Peter Zeihan has chosen to claim that the electric car revolution will start to fail around 2030 and “disappear” in the 2030s. This is another convenient claim that will give Peter Zeihan another stream of income lasting until he retires around 2040. It is something where EVs will continue to grow and scale but where there will be constant concerns about whether the growth will continue or slow. He has staked out an anti-EV opinion leader position. He will get paid for TV appearances, public speaking or consulting for combustion engine car and truck companies. Executives at those companies will want someone to create FUD (fear, uncertainty and doubt) about electric cars.
Zeihan is Essentially Claiming There Will be Peak EV
There is also vagueness in the statements and a lack of falsifiability. What is a meltdown? Is it a regular recession? Those happen on a relatively regular basis. Zeihan allows you to fill in some interpretation on the listener’s part. The listener can re-interpret the statements years later having forgetten any at-the-moment context. The biased listener can help move the goalposts for Zeihan at the moment and even later.
I could have said in 2000 that the oil fracking boom would fizzle out and decline. The oil industry booms and busts all the time. It is difficult for the world to change. The oil fracking did decline substantially after regulations and policies turned less favorable.
I could have said in 1980 that the Personal Computing boom will fade and weaken. The PCs did peak and there was the laptop, notebook waves and then the smartphone and table waves. The mainframe computers and servers were never eliminated and servers and large computers resurged with cloud computing.

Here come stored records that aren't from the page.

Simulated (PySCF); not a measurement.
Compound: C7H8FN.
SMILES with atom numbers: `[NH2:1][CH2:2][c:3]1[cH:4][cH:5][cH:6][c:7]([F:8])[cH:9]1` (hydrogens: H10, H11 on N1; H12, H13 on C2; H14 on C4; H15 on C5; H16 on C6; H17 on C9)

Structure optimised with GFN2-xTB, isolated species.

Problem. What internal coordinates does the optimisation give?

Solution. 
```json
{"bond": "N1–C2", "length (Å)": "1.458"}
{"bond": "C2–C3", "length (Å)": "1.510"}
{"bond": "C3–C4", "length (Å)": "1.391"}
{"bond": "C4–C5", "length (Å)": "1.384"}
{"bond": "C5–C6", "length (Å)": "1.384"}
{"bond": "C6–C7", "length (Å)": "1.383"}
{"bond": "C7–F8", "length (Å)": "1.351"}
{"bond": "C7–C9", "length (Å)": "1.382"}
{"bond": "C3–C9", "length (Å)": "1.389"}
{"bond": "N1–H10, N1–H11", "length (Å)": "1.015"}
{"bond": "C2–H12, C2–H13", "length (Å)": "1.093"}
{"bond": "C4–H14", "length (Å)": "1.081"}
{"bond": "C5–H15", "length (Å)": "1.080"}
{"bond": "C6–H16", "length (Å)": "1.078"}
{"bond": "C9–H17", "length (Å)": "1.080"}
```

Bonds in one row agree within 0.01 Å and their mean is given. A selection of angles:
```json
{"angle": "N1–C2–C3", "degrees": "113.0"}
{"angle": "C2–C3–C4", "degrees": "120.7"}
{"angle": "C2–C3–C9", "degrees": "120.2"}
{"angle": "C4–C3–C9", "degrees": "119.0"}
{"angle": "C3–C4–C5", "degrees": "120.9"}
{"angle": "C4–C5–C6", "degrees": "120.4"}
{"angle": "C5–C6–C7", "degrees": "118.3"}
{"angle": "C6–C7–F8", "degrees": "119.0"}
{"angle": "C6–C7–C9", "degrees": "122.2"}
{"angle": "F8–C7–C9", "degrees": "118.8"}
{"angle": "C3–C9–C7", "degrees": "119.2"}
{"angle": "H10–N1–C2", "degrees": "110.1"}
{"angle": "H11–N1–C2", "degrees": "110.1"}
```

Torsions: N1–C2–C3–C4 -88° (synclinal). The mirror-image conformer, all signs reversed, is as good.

I can make thousands of statements of the form:
Within some number of decades (maybe one decade) there will be a major recession or decline in country or major emerging industry. The major emerging industry will have major supply chain issues (perhaps crippling supply chain).
Zeihan EV is of the same form as Peak Oil people. From 1965 to today, there have been booms and busts in the business of predicting the death of the oil industry. M. King Hubbert is often credited with introducing the notion in a 1956 paper that presented a formal theory and predicted U.S. extraction to peak between 1965 and 1971.
Peak oil is the hypothetical point in time when the maximum rate of global oil production is reached, after which it is argued that production will begin an irreversible decline. It is related to the distinct concept of oil depletion; while global petroleum reserves are finite, the limiting factor is not whether the oil exists but whether it can be extracted economically at a given price. A secular decline in oil extraction could be caused both by depletion of accessible reserves and by reductions in demand that reduce the price relative to the cost of extraction, as might be induced to reduce carbon emissions
Zeihan Audience and Revenue
There is money in being an Anti-EV alarmist. Advertising money and conference money and other consulting money.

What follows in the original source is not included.